STAGE I: Matching rules (Alien)
A quasicrystal is formed like any other crystal, as a formation of atoms in a crystallization process. Since quasi-periodic tilings are highly ordered but don’t represent crystallographic symmetries, so that no periodic structure arises, the question is how the atoms know to organize and find their appropriate positions. The forces of directly adjacent atoms result in local growth rules, but they don’t inform the atoms to follow an overall quasicrystal pattern. To better understand the process and to maintain the global aperiodicness in the pattern, specific decorations are developed for numerable crystal units (embodying clusters of atoms) in order to describe local matching rules. They are called matching rules because the individual units are combined in such a way that their adjacent decoration match with each other. The matching rules direct the units to aggregate in a specific non-periodic order. They are still the conventional analog of the forces acting on atoms and molecules controlling the self-assembly in real crystals.
The matching rules are not perfect local growth rules. Unforced and wrong choices can cause building defects that affect the formation much later and even on an entirely different part of the aggregation. It may also be that the growth in compliance with the rules can’t be continued and the incorrect growth creates dead ends.
To avoid these dead ends, local growing can start on a special kernel. A defect in the decoration of the decapod violates the rules but specifies a pattern in which there are no dead ends to start. In general, solutions like these are not appropriate, since they don’t solve the original problem of creating a perfect formation through local growth beginning from an error-free configuration.

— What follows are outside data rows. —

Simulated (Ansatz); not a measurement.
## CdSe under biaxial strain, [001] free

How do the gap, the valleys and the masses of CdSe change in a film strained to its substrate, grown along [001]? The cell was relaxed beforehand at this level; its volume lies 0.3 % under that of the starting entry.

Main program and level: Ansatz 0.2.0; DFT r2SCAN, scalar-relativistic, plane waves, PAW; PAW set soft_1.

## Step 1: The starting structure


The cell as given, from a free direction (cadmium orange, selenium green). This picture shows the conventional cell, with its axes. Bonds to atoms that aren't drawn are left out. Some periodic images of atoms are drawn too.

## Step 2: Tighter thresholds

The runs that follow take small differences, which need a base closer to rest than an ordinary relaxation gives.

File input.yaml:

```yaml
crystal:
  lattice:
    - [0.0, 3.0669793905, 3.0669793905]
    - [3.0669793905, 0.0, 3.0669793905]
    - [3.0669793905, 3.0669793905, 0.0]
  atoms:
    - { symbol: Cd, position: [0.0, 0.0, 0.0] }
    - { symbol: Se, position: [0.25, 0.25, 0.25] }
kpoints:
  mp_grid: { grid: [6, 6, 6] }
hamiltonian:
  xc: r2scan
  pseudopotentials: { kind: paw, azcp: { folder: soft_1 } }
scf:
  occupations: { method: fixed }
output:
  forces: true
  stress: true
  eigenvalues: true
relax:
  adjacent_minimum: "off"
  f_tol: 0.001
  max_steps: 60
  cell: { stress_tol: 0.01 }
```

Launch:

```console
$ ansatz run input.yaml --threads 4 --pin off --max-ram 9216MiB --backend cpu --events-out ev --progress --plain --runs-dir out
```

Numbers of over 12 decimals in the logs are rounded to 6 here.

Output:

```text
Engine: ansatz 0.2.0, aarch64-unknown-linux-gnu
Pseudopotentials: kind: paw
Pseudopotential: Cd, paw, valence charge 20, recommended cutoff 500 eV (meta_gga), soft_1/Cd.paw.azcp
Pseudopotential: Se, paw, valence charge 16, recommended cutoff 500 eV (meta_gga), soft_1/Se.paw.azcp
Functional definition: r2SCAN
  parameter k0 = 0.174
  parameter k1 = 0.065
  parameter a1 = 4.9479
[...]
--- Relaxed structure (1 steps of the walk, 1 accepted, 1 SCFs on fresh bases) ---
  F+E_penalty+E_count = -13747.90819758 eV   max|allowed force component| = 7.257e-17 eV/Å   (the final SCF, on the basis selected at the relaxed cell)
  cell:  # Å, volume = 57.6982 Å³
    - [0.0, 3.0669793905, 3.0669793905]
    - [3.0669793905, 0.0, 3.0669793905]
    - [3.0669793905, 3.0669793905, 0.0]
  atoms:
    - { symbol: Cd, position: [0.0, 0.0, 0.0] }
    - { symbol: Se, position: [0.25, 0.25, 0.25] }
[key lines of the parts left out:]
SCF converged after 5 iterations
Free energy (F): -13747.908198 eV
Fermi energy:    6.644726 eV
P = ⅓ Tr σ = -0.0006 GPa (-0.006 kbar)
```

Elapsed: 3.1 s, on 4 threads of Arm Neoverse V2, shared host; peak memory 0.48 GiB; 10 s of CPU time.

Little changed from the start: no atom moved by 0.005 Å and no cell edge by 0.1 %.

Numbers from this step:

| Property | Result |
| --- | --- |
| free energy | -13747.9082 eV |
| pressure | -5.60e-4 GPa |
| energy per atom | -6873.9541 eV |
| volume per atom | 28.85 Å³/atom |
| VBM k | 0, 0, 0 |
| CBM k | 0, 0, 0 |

Matching rules as local growth rules can be assumed as the self-assembly process of natural periodic crystals, but if this is also the case for the growth of real quasicrystals is still unknown. The previously known so far are not foolproof and involve local adaptation. On the other hand, if there are absolute matching rules, the quasi-periodic tiling is determined, and their local isomorphism (LI) class is stable, which is contrary to the nature of quasicrystals.